Working with Data for REU Students
A eight week workshop presented by Liz Dobbins, NGA LTER
Introduction
This eight week workshop will introduce undergraduate students to current best practices regarding reproducible scientific research and data. The first four weeks will focus on data at different stages of a research project, and how data might live on after the original project is complete. The next four weeks will cover basic tools that enable open science. This workshop is meant to be an introduction to topics students will confront if they continue as a graduate student or scientist. Each lesson will include real-world examples and time for interactive practice.
Topic Overview
Week 1: Reproducible Research and the Data Lifecycle
This lesson will explain the motivation behind thinking about data as its own thing, regardless of scientific discipline or results. This is the set-up for the rest of the lessons.
- What is reproducible research?
- Why is it important?
- Description of the research data lifecycle (collection, preservation, publication, etc)
- Intro to best practices (scripting, metadata, preferred data formats, standards)
- Archiving your own data so it will live on
(Introduce the data to download for the next lesson)

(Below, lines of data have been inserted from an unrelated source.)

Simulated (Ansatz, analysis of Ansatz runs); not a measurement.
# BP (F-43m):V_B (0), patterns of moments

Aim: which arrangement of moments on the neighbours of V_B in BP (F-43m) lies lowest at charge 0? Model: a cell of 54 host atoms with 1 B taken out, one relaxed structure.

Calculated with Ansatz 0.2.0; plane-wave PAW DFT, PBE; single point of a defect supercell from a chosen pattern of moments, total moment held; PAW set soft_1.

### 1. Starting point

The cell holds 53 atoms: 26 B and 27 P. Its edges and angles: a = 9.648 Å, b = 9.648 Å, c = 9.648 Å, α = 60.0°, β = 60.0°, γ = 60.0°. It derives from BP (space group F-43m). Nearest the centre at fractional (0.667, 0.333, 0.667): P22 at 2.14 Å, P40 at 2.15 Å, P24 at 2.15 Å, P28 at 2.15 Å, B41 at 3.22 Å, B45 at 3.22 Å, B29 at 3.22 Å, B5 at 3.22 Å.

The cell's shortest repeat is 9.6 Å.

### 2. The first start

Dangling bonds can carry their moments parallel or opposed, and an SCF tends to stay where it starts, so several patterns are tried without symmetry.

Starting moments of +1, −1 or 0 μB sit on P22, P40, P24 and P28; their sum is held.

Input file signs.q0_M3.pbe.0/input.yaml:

Week 2: Tidy Data and Spreadsheet Best Practices
Much of a scientist’s work is data wrangling - the process of collecting and organizing data so that analysis can be done. Spreadsheets like Excel are handy for this. And using best practices at this stage will make script-based analysis easier later on.
Will draw heavily from Data Carpentries Spreadsheet Ecology
- What are the basic principles of data organization?
- How do people and computers work with data differently?
- Interactive practice cleaning a messy dataset
- Exporting data as CSV files
Week 3: Metadata - Making Data Understandable
A machine readable, tidy data file doesn’t leave room for lots of kinds of information about the data - like notes on techniques and quality control. This type of information goes into a separate file called metadata. Data isn’t complete without its metadata.
- What information goes into metadata?
- What to look for in other people’s metadata (tricky bits)
- Metadata standards (machine operable)
- FAIR principles as a goal for the future
(End with an assignment to find a source of relevant data)
Week 4: Data Archives and other Sources of Data
You’ve had a few weeks to get started on your summer research project. Were you able to find data that was relevant to your project?
An example of this type of exploration can be found at Of time series and ticks
- Students give 2-3 minute summaries of what they found
- Formats you saw, metadata standards that were used
- Proper credits for collaborators and people who gave you data (provenance)
- If time: review of common data archives for ecology and oceanography
(Introduce the bash tools that need to be downloaded and installed for the next lesson)
Week 5: Beyond the GUI
We interact with our Windows, Mac and Linux PCs via a Graphical User Interface (GUI). But data wrangling can be done more efficiently if we are familiar with the command line interface available via the bash shell. Commands we cover will be needed for the git lesson.
Will draw heavily from Software Carpentries Shell Novice Lesson
- Introducing the bash shell
- Interactive working with files and directories
- Brief overview of other things you might like to try on your own
(Introduce the git stuff that needs to be downloaded for the next lesson)
Week 6: Version Control with git
Version control systems like git are often associated with programming projects. However, version control tracks changes in any type of file. Being able to track changes is essential in reproducible research.
Will draw heavily from Software Carpentries Git Novice Lesson
- What is version control?
- How can version control help with open science? (evolving requirements)
- Start a git repository on your local machine and practice tracking files
Week 7: Sharing and Collaborating using GitHub
Once we have our files in git, we can share them with others via a remote server. GitHub is a popular service that houses these remote repositories. That makes collaboration with colleagues - even far away ones - possible.
Will draw heavily from Software Carpentries Git Novice Lesson
- Starting your own GitHub account
- Copying your local repository to a GitHub repository
- Collaborating with others via GitHub
- What sorts of science projects have work on GitHub that you can leverage?
- How do you clone or fork those projects?
(Ask for topics students would like more detail on during the last week)
Week 8: Wrap-up, Including an Opinionated Guide to Programming Best Practices
Liz has lots of opinions on good programming practices, and she’d like to share. But that won’t take a whole hour. So there will be plenty of time to cover questions on previous topics.
- Making code readable (reproducibility, again)
- Defensive programming and debugging
- How have these topics applied to your work?
- Student’s choice
Instructor information:
Liz Dobbins has been working with oceanographic data for more than 30 years in both academia and the private sector. She has collected data at sea, processed sensor data, mapped assets, utilized numerical models, and used open-source Python tools to ingest data into a public-facing data portal. She is a certified Carpentries instructor and is eager to talk about best practices regarding scientific computing.